Going solo? Recruiting is a hard business, and if you’re an independent recruiter working from home, it can present some additional challenges. Here are three things to keep in mind when branching out:
1. Solo recruiters need a strong network – from former co-workers to the talent pool, experience in a staffing firm or the industry you plan to recruit in is invaluable. Working on your own you will need a group to bounce ideas off of and consult with. How are you going to stay current with the latest in your industry? Join business groups and groups on LinkedIn, register for additional training, and stay social to keep abreast of trends and new regulations. Talk to other recruiters and firms to hear about their methods, challenges they’ve had, and things they do that work. This is something where the more you put into it, the more you get out of it.
2. Solo recruiters need a plan – working from home allows for flexibility that working for an employer may not have. But you won’t have the same structure or guidelines, so it’s a matter of effective time management and self-control. It’s important to make goals like connecting with a certain number of people per day, and working set hours each day. Make sure you have steady activity when it comes to sourcing, qualifying and submitting candidates. In addition, you won’t have the resources that a full firm has, so it’s good to make connections with other recruiters or a split network, to get orders and get revenue coming in while you build your desk.
3. Solo recruiters need to get out – email, phone calls, and Skype are great, but there’s nothing that replaces sitting down with someone face-to-face.
Once a week, Marcus Ronaldi of Marcus Ronaldi Recruiting goes into and works out of another NPAworldwide firm’s office in San Francisco. “Doing that allows me to get a better sense of the things he’s working on,” Marcus said. “There’s a criteria of submitting a candidate, vs when you’re doing calibration, like ‘does this work?’”

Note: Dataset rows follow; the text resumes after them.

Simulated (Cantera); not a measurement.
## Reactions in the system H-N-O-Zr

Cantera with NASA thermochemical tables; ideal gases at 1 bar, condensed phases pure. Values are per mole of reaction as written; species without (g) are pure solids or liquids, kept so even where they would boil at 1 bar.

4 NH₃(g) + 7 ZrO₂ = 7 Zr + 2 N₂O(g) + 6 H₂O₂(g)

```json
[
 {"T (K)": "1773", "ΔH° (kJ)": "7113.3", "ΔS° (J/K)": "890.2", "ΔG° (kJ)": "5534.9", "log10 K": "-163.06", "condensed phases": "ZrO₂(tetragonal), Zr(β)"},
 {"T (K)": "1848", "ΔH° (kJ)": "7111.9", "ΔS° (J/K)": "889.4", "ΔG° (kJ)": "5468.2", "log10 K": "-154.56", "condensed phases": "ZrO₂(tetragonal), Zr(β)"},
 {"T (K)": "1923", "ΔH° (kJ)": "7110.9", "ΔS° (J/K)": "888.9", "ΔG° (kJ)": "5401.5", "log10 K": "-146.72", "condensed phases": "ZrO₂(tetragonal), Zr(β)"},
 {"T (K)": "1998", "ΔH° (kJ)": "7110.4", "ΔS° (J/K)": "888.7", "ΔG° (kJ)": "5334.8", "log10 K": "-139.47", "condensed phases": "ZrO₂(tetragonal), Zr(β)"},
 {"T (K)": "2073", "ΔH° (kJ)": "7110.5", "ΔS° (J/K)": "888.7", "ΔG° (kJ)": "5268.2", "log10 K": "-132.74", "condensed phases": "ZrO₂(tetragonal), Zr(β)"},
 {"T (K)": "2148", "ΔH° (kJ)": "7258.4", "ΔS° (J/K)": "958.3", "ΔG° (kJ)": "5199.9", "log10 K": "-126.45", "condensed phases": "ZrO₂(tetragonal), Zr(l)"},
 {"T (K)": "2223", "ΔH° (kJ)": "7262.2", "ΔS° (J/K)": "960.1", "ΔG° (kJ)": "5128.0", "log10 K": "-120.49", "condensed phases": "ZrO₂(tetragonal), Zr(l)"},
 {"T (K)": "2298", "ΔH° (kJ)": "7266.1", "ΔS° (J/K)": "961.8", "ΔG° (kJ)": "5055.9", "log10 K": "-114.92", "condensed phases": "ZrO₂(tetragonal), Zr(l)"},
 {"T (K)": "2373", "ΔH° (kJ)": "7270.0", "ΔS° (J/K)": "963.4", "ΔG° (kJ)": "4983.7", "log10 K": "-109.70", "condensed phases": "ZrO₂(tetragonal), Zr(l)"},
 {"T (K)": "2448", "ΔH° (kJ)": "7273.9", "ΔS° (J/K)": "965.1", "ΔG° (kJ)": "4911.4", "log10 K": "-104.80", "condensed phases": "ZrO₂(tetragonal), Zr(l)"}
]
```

Another NPAworldwide member, Jim Lyons of LH International, visited another members’ office that he saw while driving through CT. He’s worked out of their office, and it’s led to several splits and a lot of money.
“If there are people in your area that have an office, find out if they have an open desk,” Marcus said. “If you have an open desk in your space, invite someone over. It’s good to meet face to face and get a sense of what people are working on.”
Are you a solo recruiter? What works for you? What challenges did you encounter first starting out?